FAR 25.102—Policy.
Plain-English Summary
FAR 25.102 states the basic Buy American policy for federal acquisitions: for public use inside the United States, agencies are to acquire only domestic end products unless an exception in FAR 25.103 applies. In practice, this section sets the default sourcing rule for supplies and end items purchased by the Government for use in the United States, and it establishes the starting point for evaluating whether a product qualifies as domestic. Its purpose is to favor U.S.-made products in federal procurement, support domestic industry, and ensure contracting decisions follow the statutory and regulatory preference structure. The section is short, but it is foundational because it tells contracting officers and contractors that foreign end products are generally not acceptable unless a listed exception or waiver applies. It also signals that the real work happens in the surrounding Buy American framework, including determining whether an item is a domestic end product and whether an exception under FAR 25.103 permits a foreign product. For contractors, this means supply chain and country-of-origin compliance must be addressed early; for contracting officers, it means the solicitation and award decision must reflect the domestic preference unless an exception is properly documented.
Key Rules
Default domestic-only rule
For acquisitions of items for public use inside the United States, the Government must acquire only domestic end products. This is the baseline policy unless an exception in FAR 25.103 applies.
Applies to public use in U.S.
The policy is tied to acquisitions for public use inside the United States, so the location and intended use of the end product matter. If the acquisition falls within that scope, the domestic preference is triggered.
Exceptions control the outcome
The rule is not absolute; FAR 25.103 may authorize an exception. Contracting officers must check whether a listed exception or waiver permits acquisition of a non-domestic end product.
End product focus
The policy applies to end products, meaning the finished supply being acquired, not every component or raw material. Determining whether the item is domestic requires applying the FAR’s domestic end product definitions and tests.
Responsibilities
Contracting Officer
Apply the domestic preference as the default rule when buying supplies for public use inside the United States, determine whether an exception under FAR 25.103 applies, and ensure the solicitation and award file reflect the correct Buy American analysis.
Contractor
Identify whether offered products are domestic end products, support country-of-origin and manufacturing representations, and alert the Government if a proposed product may be foreign or if an exception is being relied on.
Agency
Structure procurement actions to comply with the domestic preference policy, provide acquisition planning and oversight that support Buy American compliance, and ensure internal procedures align with FAR Part 25 requirements.
Practical Implications
This section creates the default expectation that U.S.-used supplies will be domestic, so contractors should verify sourcing early rather than after proposal submission.
A common pitfall is assuming a product is domestic because it is assembled in the United States; the FAR’s domestic end product test may require more than final assembly.

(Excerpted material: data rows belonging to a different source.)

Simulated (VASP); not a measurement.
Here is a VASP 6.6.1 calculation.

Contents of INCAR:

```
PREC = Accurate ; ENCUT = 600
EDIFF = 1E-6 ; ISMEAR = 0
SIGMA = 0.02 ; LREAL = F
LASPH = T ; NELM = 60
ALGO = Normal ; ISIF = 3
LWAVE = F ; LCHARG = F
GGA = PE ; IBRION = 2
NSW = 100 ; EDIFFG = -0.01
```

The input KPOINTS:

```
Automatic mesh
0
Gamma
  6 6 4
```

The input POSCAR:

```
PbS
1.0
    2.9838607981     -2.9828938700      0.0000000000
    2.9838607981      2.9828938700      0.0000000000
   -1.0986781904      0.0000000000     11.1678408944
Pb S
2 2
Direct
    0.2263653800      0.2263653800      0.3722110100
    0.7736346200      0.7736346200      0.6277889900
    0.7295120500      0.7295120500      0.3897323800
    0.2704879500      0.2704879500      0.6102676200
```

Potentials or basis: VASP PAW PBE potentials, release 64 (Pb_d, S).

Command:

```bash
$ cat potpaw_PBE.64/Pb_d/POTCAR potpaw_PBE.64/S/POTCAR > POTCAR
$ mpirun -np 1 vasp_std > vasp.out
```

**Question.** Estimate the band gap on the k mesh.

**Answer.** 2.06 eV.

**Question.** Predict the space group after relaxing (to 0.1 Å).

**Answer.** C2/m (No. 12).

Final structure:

Contracting officers should not treat the policy as self-executing without checking exceptions in FAR 25.103, since an authorized exception can change the acquisition outcome.
Documentation matters: the file should show how the domestic preference was applied and, if relevant, why an exception was allowed.
Because the rule is brief but foundational, errors often occur when teams overlook related definitions, clauses, or waiver procedures in the broader Buy American framework.
Official Regulatory Text
Except as provided in 25.103 , acquire only domestic end products for public use inside the United States.